Leadership: Too Fat To Fight


p> March 7, 2008: The German parliament is un an uproar over a report depicting the German soldiers as physically unfit for military service. It was found that 40 percent of the troops were overweight, compared to 35 percent of their civilian counterparts (of the same gender and age). The investigation also found that the troops exercise less (including participation in sports), and smoke more (70 percent do) than their civilian counterparts. The military encourages sports and physical fitness, and discourages smoking, but those efforts do not appear to be working.


It's not just a German problem. The basic problem with European military organizations is that most of them are basically make-work programs. It's long been known that many European soldiers are not really fit for action. They are uniformed civil servants. One reason many are not ready for combat, or even peacekeeping, operations, is that they don't have the equipment, or the training. And that's because up-to-date gear, and training, are expensive. A disproportionate amount of money is spent on payroll. That keeps the unemployment rate down more effectively than buying needed equipment, or paying for the fuel and spare parts needed to support training.


All this would not be an issue if Europeans did not get involved in military operations. When they do that, the deficiencies become very obvious. It happened in the 1990s, when peacekeepers were needed in the Balkans, and after that, when forces were needed in Afghanistan and Iraq. Same problem with putting together European peacekeeping forces for Darfur and Chad.


Britain is the only real exception, with  armed forces capable of going into action. But even that is under attack, as British politicians try to emulate other European nations, and save money by creating hollow forces that are there, but cannot really do much.

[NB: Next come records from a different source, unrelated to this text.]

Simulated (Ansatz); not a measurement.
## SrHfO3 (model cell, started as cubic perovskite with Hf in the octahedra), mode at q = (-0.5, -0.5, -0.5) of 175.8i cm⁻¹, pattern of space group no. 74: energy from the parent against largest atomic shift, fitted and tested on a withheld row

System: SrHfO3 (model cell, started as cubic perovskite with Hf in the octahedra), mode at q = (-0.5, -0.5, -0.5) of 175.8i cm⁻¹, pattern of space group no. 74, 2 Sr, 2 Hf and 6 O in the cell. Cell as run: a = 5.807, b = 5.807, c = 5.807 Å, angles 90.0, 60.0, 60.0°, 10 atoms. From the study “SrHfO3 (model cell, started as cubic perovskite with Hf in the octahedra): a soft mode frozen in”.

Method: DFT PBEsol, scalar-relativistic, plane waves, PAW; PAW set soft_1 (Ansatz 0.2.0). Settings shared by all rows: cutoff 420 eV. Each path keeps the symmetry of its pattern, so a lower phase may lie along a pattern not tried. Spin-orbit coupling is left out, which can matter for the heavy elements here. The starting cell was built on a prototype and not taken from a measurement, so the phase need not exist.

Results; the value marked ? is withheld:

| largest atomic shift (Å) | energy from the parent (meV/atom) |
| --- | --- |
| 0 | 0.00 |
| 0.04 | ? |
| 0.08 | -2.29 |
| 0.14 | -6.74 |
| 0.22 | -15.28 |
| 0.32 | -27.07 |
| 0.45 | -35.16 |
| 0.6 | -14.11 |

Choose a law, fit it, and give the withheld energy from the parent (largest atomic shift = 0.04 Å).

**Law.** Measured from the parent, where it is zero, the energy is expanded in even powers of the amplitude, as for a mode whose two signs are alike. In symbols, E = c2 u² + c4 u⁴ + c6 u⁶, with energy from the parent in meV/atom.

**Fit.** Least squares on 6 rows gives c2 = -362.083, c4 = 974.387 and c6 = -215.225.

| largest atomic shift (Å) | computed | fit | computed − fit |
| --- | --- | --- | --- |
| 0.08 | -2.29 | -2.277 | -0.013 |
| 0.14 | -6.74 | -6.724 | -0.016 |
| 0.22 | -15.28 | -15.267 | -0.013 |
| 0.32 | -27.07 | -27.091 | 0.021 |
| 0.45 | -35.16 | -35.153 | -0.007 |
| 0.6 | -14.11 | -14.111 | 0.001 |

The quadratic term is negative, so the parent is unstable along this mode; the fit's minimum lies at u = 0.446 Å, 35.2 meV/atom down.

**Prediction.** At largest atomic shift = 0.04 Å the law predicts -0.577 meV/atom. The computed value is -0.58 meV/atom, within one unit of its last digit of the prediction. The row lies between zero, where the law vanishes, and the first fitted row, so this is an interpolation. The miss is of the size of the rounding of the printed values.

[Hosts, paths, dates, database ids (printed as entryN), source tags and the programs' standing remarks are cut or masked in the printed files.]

And then there's the United States, which the Europeans know they can call on if they ever need some real military muscle. So confident are the Europeans, that they heap abuse and scorn on the U.S. and the American military, knowing that the Americans will still show up if Europe ever faces a threat.


With the end of the Cold War, Europe is, for the first time ever, at peace. Truly at peace. There is no military threat. There are the Islamic terrorists, but that lot doesn't have an army. They are a public safety, not a military, threat. It's a unique situation in European history, and European generals and politicians are still trying to get their heads wrapped around it. There are potential military threats, but nothing in the immediate future that requires a large force. There's peacekeeping, and that's what the Europeans are trying to organize for. That, however, costs a lot of money, and you can't support the traditional type forces, and the new peacekeeper ones, as well. But the idea of disposing of ancient military traditions and organizations is, well, hard to accept.